The ceremony began with the joint singing of the Polish anthem, followed by a speech by Prof. Marian Turski, Holocaust survivor, and vice-president of the JHI Association in Poland.

“Our civilization has adopted over a dozen symbols of resistance and heroism”, said Prof. Turski. “I have the right to say that eighty years ago, the insurgents from the Ghetto transformed the streets surrounding us – Gesia, Mila, Niska, Muranowska – into Jewish Thermopylae, they repeated the Jewish Masada, the Jewish Westerplatte. One of the commanders of the Ghetto Uprising, Marek Edelman – I was lucky to know him, I talked to him many times – he often repeated significant words: life is the most important thing. And when you have life, the most important thing is freedom, and often you have to give your life for this freedom.”

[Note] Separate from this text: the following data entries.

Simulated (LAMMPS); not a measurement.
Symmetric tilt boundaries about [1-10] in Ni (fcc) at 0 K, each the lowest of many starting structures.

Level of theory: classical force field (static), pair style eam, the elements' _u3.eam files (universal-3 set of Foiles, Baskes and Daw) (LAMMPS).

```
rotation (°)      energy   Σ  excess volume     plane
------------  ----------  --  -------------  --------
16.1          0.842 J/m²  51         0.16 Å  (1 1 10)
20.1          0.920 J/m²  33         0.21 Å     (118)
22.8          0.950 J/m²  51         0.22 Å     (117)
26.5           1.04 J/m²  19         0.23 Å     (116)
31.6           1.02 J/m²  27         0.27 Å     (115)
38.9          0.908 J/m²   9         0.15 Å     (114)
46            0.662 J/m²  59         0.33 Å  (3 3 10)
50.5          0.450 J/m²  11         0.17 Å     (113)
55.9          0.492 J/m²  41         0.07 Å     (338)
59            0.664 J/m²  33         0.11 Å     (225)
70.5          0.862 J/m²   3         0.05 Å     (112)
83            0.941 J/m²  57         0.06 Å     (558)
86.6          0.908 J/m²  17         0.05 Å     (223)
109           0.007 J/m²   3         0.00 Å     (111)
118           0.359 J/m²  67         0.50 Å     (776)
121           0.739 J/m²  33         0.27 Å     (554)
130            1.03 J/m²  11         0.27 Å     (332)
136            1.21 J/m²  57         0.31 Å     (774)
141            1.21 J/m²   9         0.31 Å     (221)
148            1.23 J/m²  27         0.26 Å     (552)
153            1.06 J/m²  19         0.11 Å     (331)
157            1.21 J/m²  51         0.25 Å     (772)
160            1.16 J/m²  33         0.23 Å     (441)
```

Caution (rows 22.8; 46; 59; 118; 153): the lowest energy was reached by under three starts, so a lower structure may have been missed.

Then, the Representative Band of the City of Kiryat Motzkin “Kova tembel” from Israel, prepared by Iris Beit-Halevi Shnajder, the Children’s Choir of the City of Lodz under the direction of Waldemar Sutryka, and the Władysław Skoraczewski Artos Choir at the Grand Theater of the National Opera under the direction of Danuta Chmurska, sang the Jewish partisans’ song Zog nit keyn mol, written in 1943 by the Vilnius poet Hirsz Glik.After listening to the song, the presidents of Poland, Israel, Germany and Warsaw, as well as Ronald Lauder, chairman of the World Jewish Congress, spoke.

“The insurgents of the Warsaw Ghetto are an undying example of bravery and heroism, they are a symbol of courage, dignity, and bravery like lions. We will never forget them,” said the President of the Republic of Poland, Andrzej Duda.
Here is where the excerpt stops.